The Network Of The Future
     Internet2 runs on a backbone known as Abilene, which was built by Qwest Communications, Nortel Networks and Cisco and donated for five years to Internet2. There are no plans to make the Internet2 the next mainstream Internet; rather, the products and lessons learned by researchers and students using it are expected to take their knowledge and apply it to the existing Internet.
     IBM, for example, is using Internet2 to test its next generation of server technology and its newest wireless and voice-demand products. Mike Nelson, the director of Internet technology and strategy for IBM, said the company envisions the Internet eventually becoming like electricity -- essential and always there.
     "It will be like it is part of the woodwork," Nelson said. "You might use it without even knowing it."
     Sun Microsystems is using Internet2 to develop new technical standards for applications that can run on a high-speed network and to create new server and security products. The firm also is developing a giant server directory for students in the universities that connect to Internet2 to access information at other universities more easily, said Marc Hamilton, the director of Sun's global technology office in the global education division.
     "As we develop new technologies, we can put them in the [Internet2] and the researchers will work with us. It's a good place to test them because researchers can come up with good ideas and help us augment our" R&D efforts, Mike Turzanski, Cisco's manager of Advanced Internet Initiatives, added of his company's efforts to test next-generation routers on Internet2.

'The In-Between Stage'
     But with high-speed Internet access currently available to only 9 percent of users currently the demand for many of the products being developed through the Internet2 remains in doubt.
     Though numerous telecommunications companies have spent millions to upgrade Internet networks, getting fiber to homes and many businesses has proved elusive, and many builders of products for broadband networks have folded. In addition, the demand for high-speed data services has not caught on as quickly as analysts had expected.
     "We are at the in-between stage, where we've gone from nothing -- no Internet -- to something," said Donald Mitchell, who handles strategic collaborations at the National Computational Science Alliance, a partnership of 50 college research institutions. "But to get from something ... to something really good is going to take a lot of money, and no one has developed the application that is going to really drive the demand to make it worth spending the money."
     Vint Cerf, one of the fathers of the Internet and now a senior vice president at WorldCom, sees demand for high-quality video conferencing and video streaming as potential drivers for upgrading the Internet. If entertainment companies are able to address piracy concerns and agree to distribute their products on the Web, that development also could create more broadband demand.
     Mitchell said compelling educational material also could spark demand. For example, the Los Angeles-based Shoah Foundation, founded by movie director Steven Spielberg, this summer began cataloguing and indexing 52,000 video testimonies of Holocaust survivors, and the foundation eventually plans to make them available online. The graphics-heavy videos will require the use of high-speed machines and Internet connections.
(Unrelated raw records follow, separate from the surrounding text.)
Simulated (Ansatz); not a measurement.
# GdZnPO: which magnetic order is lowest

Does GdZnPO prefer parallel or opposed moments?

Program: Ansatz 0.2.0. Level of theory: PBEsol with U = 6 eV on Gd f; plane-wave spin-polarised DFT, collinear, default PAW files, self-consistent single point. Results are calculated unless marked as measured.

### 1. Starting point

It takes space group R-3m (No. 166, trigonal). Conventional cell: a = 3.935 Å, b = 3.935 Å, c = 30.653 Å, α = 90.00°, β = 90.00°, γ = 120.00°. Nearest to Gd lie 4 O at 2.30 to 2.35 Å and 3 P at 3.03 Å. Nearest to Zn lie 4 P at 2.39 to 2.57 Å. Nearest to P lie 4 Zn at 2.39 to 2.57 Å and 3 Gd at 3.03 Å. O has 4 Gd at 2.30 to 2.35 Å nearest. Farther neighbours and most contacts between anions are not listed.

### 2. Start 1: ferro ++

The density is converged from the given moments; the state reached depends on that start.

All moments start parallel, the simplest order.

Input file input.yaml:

     "We need applications that just cannot be done unless you have a high-speed network," said Mitchell. "That will drive demand."

Building Momentum ... And The R&D Budget
     But just like the Internet itself, momentum is more likely to build as even more institutions, companies and individuals gain access to a high-speed network.
     Internet2, which is formally run by the University Corporation for Advanced Internet Development (UCAID), is continually adding new companies and universities to its network and is linking to networks across the world. Right now there are 3 million potential users, and that number will continue to grow, Bachula said. And more and more traditional corporations like Caterpillar and Ford have become members of the network.
     "We are moving toward an era with virtual corporations, with suppliers and facilities worldwide, and a high-performance Internet can connect them in a way that the current Internet can't," Bachula said.
     UCAID also recently opened Internet2 to state education departments and museums. Eleven states have applied to link to the network, which could give elementary and secondary school districts access to the high-speed network.
     To help the state education departments afford the connection fee, Internet2 plans to charge $30,000 a year. The departments also would have to pay $2,000 each for the number of House members the states have. For example, Nebraska only has three members in the House, and would pay $6,000 on top of the $30,000 in fees.
     Universities, on the other hand, pay about $90,000 to connect to the network, while companies pay between $25,000 and $1 million, depending on size. The NSF does not directly provide money to Internet2, but annual research and advanced technology grants to universities often are used toward supporting connection fees and maintaining their connections to the network.
     Bachula said the Internet2 could use more government financial support, and he has been encouraged by Congress' efforts to double R&D funding. Those efforts failed to win final approval in the past, but Bachula hopes House Science Committee Chairman Sherwood Boehlert, R-N.Y., will renew the bid for doubling R&D funding again this fall.
     "Private-sector investment in R&D has dried up, so the activities by our universities to focus on what is next is even more important," Bachula said.